FIG. 9 shows a flow chart outlining a process (900) according to an aspect of the disclosure. The process (900) can be used in a video decoder. In various aspects, the process (900) is executed by processing circuitry, such as the processing circuitry that performs functions of the video decoder (110), the processing circuitry that performs functions of the video decoder (210), and the like. In some aspects, the process (900) is implemented in software instructions, thus when the processing circuitry executes the software instructions, the processing circuitry performs the process (900). The process starts at (S901) and proceeds to (S910).

At (S910), a bitstream that comprises coded information of a current block is received.

At (S920), a plurality of hypotheses for a decoder side quantization shifting offset prediction are determined. A hypothesis in the plurality of hypotheses corresponds to a potential quantization shifting offset setting in a transform domain of the current block.

At (S930), cost values respectively associated with the plurality of hypotheses are calculated.

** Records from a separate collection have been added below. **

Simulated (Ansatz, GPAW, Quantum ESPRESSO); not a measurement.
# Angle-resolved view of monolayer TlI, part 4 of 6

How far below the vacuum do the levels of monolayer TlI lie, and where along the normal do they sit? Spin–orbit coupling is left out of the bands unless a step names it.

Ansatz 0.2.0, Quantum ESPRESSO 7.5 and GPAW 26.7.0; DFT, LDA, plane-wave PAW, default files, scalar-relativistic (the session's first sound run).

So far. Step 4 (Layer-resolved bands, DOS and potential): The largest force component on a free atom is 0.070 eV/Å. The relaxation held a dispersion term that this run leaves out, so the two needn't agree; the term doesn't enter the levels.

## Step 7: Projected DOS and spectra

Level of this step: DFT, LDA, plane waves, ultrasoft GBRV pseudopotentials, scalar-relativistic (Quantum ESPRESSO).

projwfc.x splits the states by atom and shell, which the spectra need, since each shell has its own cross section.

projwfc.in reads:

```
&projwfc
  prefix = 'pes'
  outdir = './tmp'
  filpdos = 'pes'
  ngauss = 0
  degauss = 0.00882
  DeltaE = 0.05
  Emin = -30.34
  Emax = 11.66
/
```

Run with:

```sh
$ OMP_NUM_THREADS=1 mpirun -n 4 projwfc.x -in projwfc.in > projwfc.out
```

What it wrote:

At (S940), a specific hypothesis is selected from the plurality of hypotheses according to the cost values.

At (S950), one or more quantization shifting offsets for transform coefficients in the transform domain are determined based on the specific hypothesis.

At (S960), the transform coefficients are reconstructed based on the one or more quantization shifting offsets. For example, quantized coefficients are decoded from the bitstream, dequantization can be performed to obtain dequantized coefficients, and the dequantized coefficients are combined with the quantization shifting offsets to obtain the transform coefficients.

At (S970), residuals in a spatial domain of the current block are calculated based on the transform coefficients in the transform domain. For example, inverse transform can be performed according to the transform coefficients to obtain the residuals in the spatial domain.

At (S980), the current block is reconstructed according to the residuals in the spatial domain. For example, a predictor of the current block can be combined with the residuals to obtain the reconstructed current block.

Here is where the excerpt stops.